Kurd-led forces overrun last Daesh-held village in Syria: monitor

The operation was part of a broader offensive started by the Syrian Democratic Forces in September. Above, US army vehicles support the SDF in Deir Ezzor. (AFP)
  • Search operations in the village continue to look for any Daesh members who might be hiding
  • Almost 1,800 extremists have surrendered since December

BEIRUT: Kurdish-led fighters overran the last village held by the Daesh group in Syria on Wednesday, confining its once vast cross-border “caliphate” to two small hamlets, a war monitor said.
It is the culmination of a broad offensive launched by the Syrian Democratic Forces last September with US-led coalition support in which they have reduced the extremists’ last enclave on the north bank of the Euphrates valley near the Iraqi border to a tiny rump.
The capture of the village of Baghouz leaves the few remaining diehard Daesh fighters holed up in scattered homesteads among the irrigated fields and orchards on the north bank of the Euphrates Valley.
“Search operations are continuing in Baghouz to find any Daesh fighters who are still hiding,” the head of the Britain-based Syrian Observatory for Human Rights, Rami Abdel Rahman told AFP.
“The SDF will now have to push on into the farmland around Baghouz.”
“Around 4,900 people, mostly women and children but including 470 Daesh fighters, have fled the extremists’ fast dwindling enclave since Monday, Abdel Rahman said late on Tuesday.
Of those 3,500 surrendered to the advancing SDF on Tuesday alone.
They were evacuated on dozens of trucks chartered by the SDF.
The fall of Baghouz follows the SDF’s capture of the enclave’s sole town of Hajjin and the villages of Al-Shaafa and Sousa in recent weeks.
The new wave of departures means that nearly 27,000 people have left former Daesh areas since early December, including almost 1,800 extremists who have surrendered, the Observatory said.
The whereabouts of the ultra-elusive Daesh supremo Abu Bakr Al-Baghdadi, who has made just once public appearance — in Iraq’s then Daesh-held second city Mosul in 2014 — are unknown.
It is a far cry from the extremists’ peak in 2014, when they overran large parts of Syria and neighboring Iraq and Baghdadi proclaimed a “caliphate” in areas under their control.
The gains have come at the cost of heavy losses for the mainly Kurdish fighters of the SDF and despite their sense of betrayal by their US ally after President Donald Trump made the surprise announcement last month that Washington would withdraw all its troops.

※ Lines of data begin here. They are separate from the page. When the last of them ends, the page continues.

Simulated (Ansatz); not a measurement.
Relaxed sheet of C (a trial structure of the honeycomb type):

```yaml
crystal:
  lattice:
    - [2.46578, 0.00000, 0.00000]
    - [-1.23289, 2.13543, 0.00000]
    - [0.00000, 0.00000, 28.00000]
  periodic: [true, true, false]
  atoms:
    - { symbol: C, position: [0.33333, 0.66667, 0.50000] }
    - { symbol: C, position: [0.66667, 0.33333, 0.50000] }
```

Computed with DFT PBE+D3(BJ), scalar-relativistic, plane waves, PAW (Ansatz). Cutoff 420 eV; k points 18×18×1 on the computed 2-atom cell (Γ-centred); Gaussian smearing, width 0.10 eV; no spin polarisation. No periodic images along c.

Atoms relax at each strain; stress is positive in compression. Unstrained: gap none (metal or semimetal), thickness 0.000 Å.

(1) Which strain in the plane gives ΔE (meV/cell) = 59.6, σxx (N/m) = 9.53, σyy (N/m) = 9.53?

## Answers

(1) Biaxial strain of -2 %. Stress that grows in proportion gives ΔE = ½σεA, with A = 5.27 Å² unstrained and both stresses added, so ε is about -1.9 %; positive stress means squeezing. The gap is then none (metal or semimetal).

Neighboring Turkey has threatened repeatedly to launch a cross-border operation to crush the Kurdish fighters of the SDF and the autonomous region they have set up in areas of northern and northeastern Syria under their control.
Turkish troops had been held at bay by the intervention of US troops who set up observation posts along the border and mounted joint patrols with Kurdish fighters.
But with those troops gone, the Kurds fear they will be exposed to the full might of the Turkish military.